In general, all recruiters’ fees are based on the market value of the candidate provided, so the amount you pay can vary significantly depending on economics. If a person has more experience or achieved a higher level than another, they can command more money which translates to a higher fee required. Likewise, expect to pay more for expertise that is in high demand or skills that are difficult to find. Before getting to specifics on dollar amounts, though, there are a few different ways you can hire someone.
TYPES OF HIRING
At its simplest view, a company is either looking for help to fill a job opening via Direct Hire or Contract – here is the difference:
- Direct Hire – Also commonly referred to as a permanent hire, the company asks the recruiter to identify an employee that the company will be adding to its own payroll. The recruiter is paid in full when the candidate starts the new job and the transaction is complete.
- Contract Hire – This type of hire is meant to fill a short-term need, and the candidate is referred to as a Contractor, Consultant, or Temp. As the need is not long-term, the company does not want to hire an employee and have to fire them once the project or need is fulfilled. In this case, the employee they want is on the recruiting firm’s payroll but is “rented out” on an hourly, weekly, or monthly basis. Hourly is by far the most common.
- Contract-to-Hire – this is a combination of the first two used when a company wants to “try before they buy” by bringing on a potential future employee on a contract basis then offering them a permanent position if they perform well.
For Direct Hire, the fee is based on a percentage of the salary level the candidate is offered, with the most common being 25%. So, for a candidate that you offer a base salary of $100K, you will be charged a one-time fee of $25K, usually payable within 30 days of start date. Fee percentages can range from 20% to 30% for a variety of reasons (see blog IS PRICING NEGOTIABLE?). For executive level searches at big companies, a common method to hire is called a Retained Search, which is typically 33% of estimated first year compensation, which can easily double or triple a regular fee (see blog CONTINGENCY VS RETAINED).

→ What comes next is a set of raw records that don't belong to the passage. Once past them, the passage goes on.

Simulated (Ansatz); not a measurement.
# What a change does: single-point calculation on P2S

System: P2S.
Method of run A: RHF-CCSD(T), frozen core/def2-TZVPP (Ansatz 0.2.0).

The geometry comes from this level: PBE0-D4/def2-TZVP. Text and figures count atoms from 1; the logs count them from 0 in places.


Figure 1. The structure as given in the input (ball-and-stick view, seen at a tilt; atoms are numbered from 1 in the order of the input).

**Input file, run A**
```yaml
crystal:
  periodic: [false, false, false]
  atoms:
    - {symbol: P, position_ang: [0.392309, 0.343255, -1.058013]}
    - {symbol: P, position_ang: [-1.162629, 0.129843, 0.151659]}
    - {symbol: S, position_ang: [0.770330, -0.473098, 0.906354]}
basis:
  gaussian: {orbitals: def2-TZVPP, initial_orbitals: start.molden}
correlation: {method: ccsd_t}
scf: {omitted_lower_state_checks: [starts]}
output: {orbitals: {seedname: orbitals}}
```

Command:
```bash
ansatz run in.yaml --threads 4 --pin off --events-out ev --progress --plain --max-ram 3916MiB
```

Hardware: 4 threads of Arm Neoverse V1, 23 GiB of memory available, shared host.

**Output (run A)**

For Contract, the most common method is based on an hourly rate (the “pay rate”) that the contractor will be paid which is then “marked up” to determine the hourly rate the company will pay (the “bill rate”). For example, a person that would typically be paid $100K in a direct hire situation might negotiate a pay rate around $55/hr or so, based on 2080 hours in a year and adding a slight premium to make up for benefits. Then, if the markup rate is 65%, the bill rate will be $90.75/hr. There is a ridiculously wide range of markups out there depending on the type of contractor, the work required and the business model of the search firm. For a high volume of low wage workers, the markup might be 40%. For a highly specialized consultant working for a top firm in a niche industry, it can be 150%+. Most will likely fall in the 50-80% markup range.
While every prudent business wants to save on costs, keep in mind a time-honored rule about employment that accurate MOST of the time: “Good people aren’t cheap, and cheap people aren’t good”.